Tahoe landowners eye high-court case

Reno Gazette-Journal
Tuesday February 27th, 2001

Lake Tahoe homeowners are closely watching a U.S. Supreme Court land-use case in Rhode Island for help in taking their similar dispute to the highest court, a lawyer said Monday.

On Monday, the high court heard arguments in the Rhode Island case, in which developer Anthony Palazzolo sought state approval to fill in 18 coastal wetland acres in Westerly, R.I. He was turned down each time, and in 1988 he sued for about $3.1 million he says he would have earned by building 74 houses on the land.

“I’m optimistic that the landowner will prevail in this case,” said Larry Hoffman, attorney the Tahoe Sierra Preservation Council, which has filed a petition requesting the U.S. Supreme Court to rule on its 17-year-old lawsuit.

Hoffman said that at least five Supreme Court justices have demonstrated support for landowners’ rights.

On Monday, Palazzolo’s lawyer argued that the landowner had been deprived unjustly of control of his property. “Mr. Palazzolo can make no use whatsoever of any of his wetland,” his lawyer, James Burling, told the justices.

The Constitution’s Fifth Amendment bars the government from taking property without fair payment. In 1992, the justices bolstered property owners’ right to payment when government regulations strip their land of economic value.

The issue in the case is similar to the debate surrounding to a Tahoe City legal action. Last month, the Tahoe Sierra Preservation Council filed a petition requesting the U.S. Supreme Court to rule on its 17-year-old lawsuit, which alleges that regulations imposed by the Tahoe Regional Planning Agency illegally robbed its clients of their property rights.

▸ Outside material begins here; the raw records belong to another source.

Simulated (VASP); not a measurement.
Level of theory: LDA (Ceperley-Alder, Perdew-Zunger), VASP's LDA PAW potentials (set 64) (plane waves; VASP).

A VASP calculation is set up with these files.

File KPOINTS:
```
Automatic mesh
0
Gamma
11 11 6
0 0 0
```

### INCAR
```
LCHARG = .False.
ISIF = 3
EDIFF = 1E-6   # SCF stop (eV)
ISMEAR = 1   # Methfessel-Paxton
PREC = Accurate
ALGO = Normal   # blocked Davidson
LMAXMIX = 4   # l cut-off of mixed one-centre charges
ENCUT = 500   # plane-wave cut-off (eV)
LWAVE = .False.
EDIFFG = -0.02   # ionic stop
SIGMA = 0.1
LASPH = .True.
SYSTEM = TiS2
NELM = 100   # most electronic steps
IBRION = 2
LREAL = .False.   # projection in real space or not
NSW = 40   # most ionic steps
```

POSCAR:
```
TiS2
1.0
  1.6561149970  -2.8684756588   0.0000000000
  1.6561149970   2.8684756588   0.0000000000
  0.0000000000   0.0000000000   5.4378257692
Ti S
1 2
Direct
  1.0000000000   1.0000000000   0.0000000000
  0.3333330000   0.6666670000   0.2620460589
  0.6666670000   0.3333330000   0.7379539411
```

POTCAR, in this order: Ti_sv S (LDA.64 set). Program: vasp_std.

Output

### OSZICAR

The property group contends a series of regulations imposed by TRPA in the early 1980s precluded any economic use of single-family lots owned by 449 people without compensation. Landowners seek some $27 million in damages against the bistate agency established by Congress in 1969 to protect Lake Tahoe.

Hoffman said he expects the high court to decide whether to hear the Tahoe case by this summer. Hoffman said the high court has agreed to look at one major land-use case in each of the last several years. He said he hopes the justices will agree to examine the Tahoe case in its next term.

In a convoluted argument session on Monday, the justices considered several questions in the Rhode Island case:

o Was Palazzolo’s case ready to be heard by a court, since he had never sought permission to build the 74-lot subdivision that was the focus of his lawsuit?

o In deciding whether government limits on filling in wetlands harmed Palazzolo economically, should courts look only at the 18 acres of wetland or the full piece of land, which includes a higher-ground area on which a house could be built?

o Did he lose his right to sue since the limits on filling wetlands predated his acquisition of the property in 1978?

Burling contended Palazzolo could sue because a prior owner of the land had the right to reclaim the wetland. Justice David H. Souter expressed doubts. “If rights to land use pass from owner to owner, … how far back does the chain go?” he asked. “It seems there is no logical stopping place until you get to Roger Williams and the 17th-century settlement” of Rhode Island.

But Justice Sandra Day O’Connor wondered about a “poor little old widow woman” who cannot develop her land and sells it to a new owner who challenges the land-use regulation. “What’s the matter with that?” she asked.

State Attorney General Sheldon Whitehouse contended “there is value in this property” because a home could be built on the higher-ground area of the land.

Palazzolo had sought to build a beach club on the wetland and had filed an earlier application to fill in the land without specifying how the land would be used.

“Do you know any zoning authority in the United States that would allow a major filling without knowing what would be constructed on it?” Justice Anthony M. Kennedy asked the man’s lawyer. Later, however, Kennedy told Whitehouse that at some point the state had an obligation “to come forward and say what it will allow.”

The Rhode Island Supreme Court ruled against Palazzolo, saying his claim was not ready to be heard by a court because he never sought permission to build the 74-home development.

The court also said he had no “reasonable investment-backed expectation” because the regulations were in place before he acquired the property.

The case is being closely watched by organizations on both sides of the property-rights debate. Among those supporting Palazzo are Defenders of Property Rights, the National Association of Home Builders and the American Farm Bureau Federation.

Supporters of Rhode Island include the National Wildlife Federation, the National Conference of State Legislatures and 18 states.

The case is Palazzolo v. Rhode Island, 99-2047.